ST. LOUIS (AP) -- Attorneys for the St. Louis Rams have filed a tax appeal with the state of Missouri, seeking a refund of about $400,000.
The St. Louis Post-Dispatch reports that the Rams have also asked the state to forgive an additional $445,000 in unpaid taxes. So far, the state has refused to give any money back to the NFL team.
The Rams have contested tax assessments before—they’ve filed six appeals since 2008, amounting to $4.7 million at face value.
There’s no way to tell what happened with each case, but the Missouri Department of Revenue says four of the cases were settled. The state would not offer details, claiming that sales tax receipts are closed records.

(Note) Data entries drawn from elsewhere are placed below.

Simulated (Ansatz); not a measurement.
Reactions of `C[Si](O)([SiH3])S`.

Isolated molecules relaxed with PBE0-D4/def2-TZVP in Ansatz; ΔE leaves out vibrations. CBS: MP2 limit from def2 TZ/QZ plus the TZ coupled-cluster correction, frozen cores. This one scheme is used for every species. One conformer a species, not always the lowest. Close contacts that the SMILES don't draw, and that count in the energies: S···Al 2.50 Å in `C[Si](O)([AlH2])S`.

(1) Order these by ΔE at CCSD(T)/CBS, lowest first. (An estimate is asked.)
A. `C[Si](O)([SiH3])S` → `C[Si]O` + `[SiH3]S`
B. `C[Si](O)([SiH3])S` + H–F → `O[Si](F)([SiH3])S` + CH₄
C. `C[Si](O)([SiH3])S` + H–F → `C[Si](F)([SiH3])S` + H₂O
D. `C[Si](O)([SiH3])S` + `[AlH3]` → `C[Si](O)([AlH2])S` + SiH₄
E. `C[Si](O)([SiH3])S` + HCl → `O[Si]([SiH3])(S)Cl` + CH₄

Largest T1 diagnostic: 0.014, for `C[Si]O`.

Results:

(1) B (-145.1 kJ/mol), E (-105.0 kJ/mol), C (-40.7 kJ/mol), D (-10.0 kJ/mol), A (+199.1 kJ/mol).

A message seeking comment from the Rams on Thursday was not returned.
The Post-Dispatch reported that the appeals began after a state audit in September 2008, when the Rams were told that the team owed nearly $1.4 million in unpaid taxes on luxury club memberships. The Rams protested that assessment—the first of the six appeals.
“Some people are just a little more aggressive in trying to diminish their state tax bills,” said Henry Ordower, a tax law professor at Saint Louis University. He said appeals have been more common in recent years because states have sought ways to increase their tax collection.
“Every state has been more assertive in collecting state taxes,” Ordower said. “States need money.”
The Rams collect about 4 percent in state sales tax, 4.5 percent in city sales tax and an additional 5 percent for the city amusement tax, totaling about $13.50 on a $100 ticket.
The team also sells something called a “club membership.” Club memberships add $1,000 on top of the ticket price, and members get food and beverage discounts, entry to draft previews, training camp practices and special events, and other benefits.
In the 2008 filing, the Rams argued that club memberships are benefits, not tickets, and shouldn’t be subjected to sales taxes.
In the other appeals, the team argued it is not subject to states sales tax at all. Then in 2011, the Rams said they discovered they were “erroneously” calculating sales taxes on a base ticket price inflated by the city taxes. That means the city was collecting about 40 cents too much on each $100 ticket.
That led to appeals for reimbursement of $401,000 and $445,000 over the past two years.